Rowan Atkinson's argument, namely that there should be a correlation between popular appeal and critical acclaim, does not stand up. If it were the case then there would never be a need for judging panels. The top three at the box office would simply win the top three prizes. It can be hard for those involved to accept that, just as it can be hard for them to accept that they may have now joined the comedy establishment that they once picked up awards for pillorying.

IN THE whole HarperCollins affair, the publisher's best-selling author, Jeffrey Archer, has been unusually silent. No longer. He explained to me in his penthouse flat that he had felt in a difficult position, being an old friend of the two opposing protaganists - UK chairman Eddie Bell and his own editor, whistleblower Stuart Proffitt. But he did manage to find words, none too friendly, for his fellow authors threatening to leave the tarnished publishers. "You don't walk out on old friends just to get a bit of praise and publicity."

So could I take it that Lord Archer's agent would not be renegotiating his own three-book deal? "I don't have an agent any more," he grinned, glancing up at the Monet on the wall. "When you earn what I do, 15 per cent comes to rather a lot."

NOEL COWARD, I suspect, might have taken quite a fancy to Blur's Damon Albarn. But the two are never to be linked, not even on disc. Albarn collaborated with Michael Nyman on a version of Coward's London Pride for a new tribute album. But executive producer Neil Tennant of the Pet Shop Boys has rejected it. Apparently the pair had written an experimental electronic track. "It bears no resemblance to the original," says a startled spokeswoman. And thus The Master's chance of joining Cool Britannia disappears.

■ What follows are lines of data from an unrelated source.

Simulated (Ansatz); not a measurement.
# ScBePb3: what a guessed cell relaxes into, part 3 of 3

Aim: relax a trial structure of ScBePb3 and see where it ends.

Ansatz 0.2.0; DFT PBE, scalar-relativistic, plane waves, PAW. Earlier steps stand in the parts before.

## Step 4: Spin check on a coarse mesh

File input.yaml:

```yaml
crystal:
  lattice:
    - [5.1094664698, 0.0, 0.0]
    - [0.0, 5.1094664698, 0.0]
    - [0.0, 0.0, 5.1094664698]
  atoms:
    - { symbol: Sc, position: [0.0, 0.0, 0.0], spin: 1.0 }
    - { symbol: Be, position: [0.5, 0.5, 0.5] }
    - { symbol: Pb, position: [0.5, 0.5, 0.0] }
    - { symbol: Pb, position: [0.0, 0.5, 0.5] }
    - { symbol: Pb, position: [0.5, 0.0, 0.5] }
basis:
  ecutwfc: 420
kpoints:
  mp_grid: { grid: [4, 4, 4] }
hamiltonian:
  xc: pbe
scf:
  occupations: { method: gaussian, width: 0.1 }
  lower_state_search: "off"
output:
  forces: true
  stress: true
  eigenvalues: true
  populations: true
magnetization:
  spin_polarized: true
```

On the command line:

THE quarterly journal of the National Art Collections Fund places the obituaries column for leading figures in the art world next to the column on people moving jobs. So next to the heading Obituary is the heading "Going, Going, Gone". I can reassure Lord Gowrie's friends that though his name appeared under the black letters GOING, he may be leaving the Arts Council but remains in robust health.